Togo leave African Cup
CABINDA, Angola (AP):
Togo withdrew from a continentwide soccer tournament and their players reluctantly left Angola yesterday, two days after a deadly ambush on the team bus killed three and injured eight.
A separatist leader warned, however, that violence would not likely end.
It took a call from Togo's president to persuade the players to leave the African Cup of Nations; they said they wanted to stay and compete in honour of the assistant coach, team spokesman and Angolan bus driver who died in Friday's attack.
The government dispatched the presidential plane, while Togo's Prime Minister Gilbert Houngbo said Angola had not done enough to protect the team after the attack in Cabinda - the oil-rich region in northern Angola which has seen occasional separatist violence.
"We fully understand our government's decision to leave because they didn't receive enough guarantees for our security," forward Thomas Dossevi told The Associated Press. "We as players, we wanted to stay to honour the memory of our dead people, but both positions are understandable."
Togo team captain Emmanuel Adebayor, speaking in an interview with France's RMC radio yesterday, said the team had decided finally to "pack our bags and go home" after the Manchester City striker got a call from Togo President Faure Gnassingbé himself urging them to return.
"That's what made the difference," Adebayor was quoted as saying in a transcript of his interview on RMC's website.
Boarding the plane, Adebayor told journalists: "We have to mourn our dead. We go back home to do this."
Togo Sports Minister Christophe Padumhokou Tchao, who was accompanying the team home, told the AP three days of mourning had been declared in his homeland.
"We can't be in a period of mourning and at the same time be in the festival" of sport, he said.
He added Togo had asked organisers to postpone the tournament.
The airport scene was chaotic, with dozens of police struggling against a crowd of journalists. Two planes carrying the players and officials then sat on the tarmac for several hours before taking off.
The tournament began earlier yesterday with an opening ceremony in a Chinese-built stadium in the capital, Luanda, livened by fireworks as well as both traditional and contemporary performers. Several African heads of state attended, including President Rupiah Banda of Zambia and South Africa's Jacob Zuma, whose country will host the World Cup later this year
"Despite the terrorist attack, Cabinda will remain a hosting city," Angolan President Jose Eduardo dos Santos said in an opening speech. "There is no need to be afraid."

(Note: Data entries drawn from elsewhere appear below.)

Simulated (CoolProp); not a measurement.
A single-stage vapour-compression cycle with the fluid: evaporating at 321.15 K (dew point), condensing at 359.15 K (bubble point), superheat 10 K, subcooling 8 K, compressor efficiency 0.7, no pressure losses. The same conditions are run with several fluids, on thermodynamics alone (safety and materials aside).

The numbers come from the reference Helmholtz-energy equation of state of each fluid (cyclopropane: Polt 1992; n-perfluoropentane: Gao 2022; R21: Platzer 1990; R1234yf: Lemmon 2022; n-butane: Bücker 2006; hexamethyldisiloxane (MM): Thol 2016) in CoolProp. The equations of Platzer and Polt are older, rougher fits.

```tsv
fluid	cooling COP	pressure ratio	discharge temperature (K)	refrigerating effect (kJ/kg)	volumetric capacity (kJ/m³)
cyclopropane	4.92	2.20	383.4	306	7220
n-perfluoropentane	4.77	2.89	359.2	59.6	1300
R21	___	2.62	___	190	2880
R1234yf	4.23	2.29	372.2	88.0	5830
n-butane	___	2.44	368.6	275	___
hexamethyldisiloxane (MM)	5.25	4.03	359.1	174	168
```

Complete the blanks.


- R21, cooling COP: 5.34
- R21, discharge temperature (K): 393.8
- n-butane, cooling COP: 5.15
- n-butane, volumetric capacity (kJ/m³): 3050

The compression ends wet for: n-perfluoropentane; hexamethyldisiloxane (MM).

Most top officials of the African Football Confederation, known by its French initials CAF, went Saturday to Cabinda, where some of the injured were still recovering, and implored Togo to stay.
CAF president Issa Hayatou said he'd received a guarantee from Angola Prime Minister Antonio Paulo Kassoma that security would be beefed up for all teams and at all venues.
In a telephone interview with AP yesterday, Tiburcio Tati Tchingobo, minister of defence in the self-declared Federal State of Cabinda, denied his Front for the Liberation of the Enclave of Cabinda forces, or FLEC, were responsible for the ambush. He said that whoever was responsible was sparked by a level of frustration that could lead to more violence.
"The tournament can go on, but we are worried about security. We don't have any problem with our fellow African brothers," he said, when contacted on a satellite phone number, saying he was in Cabinda.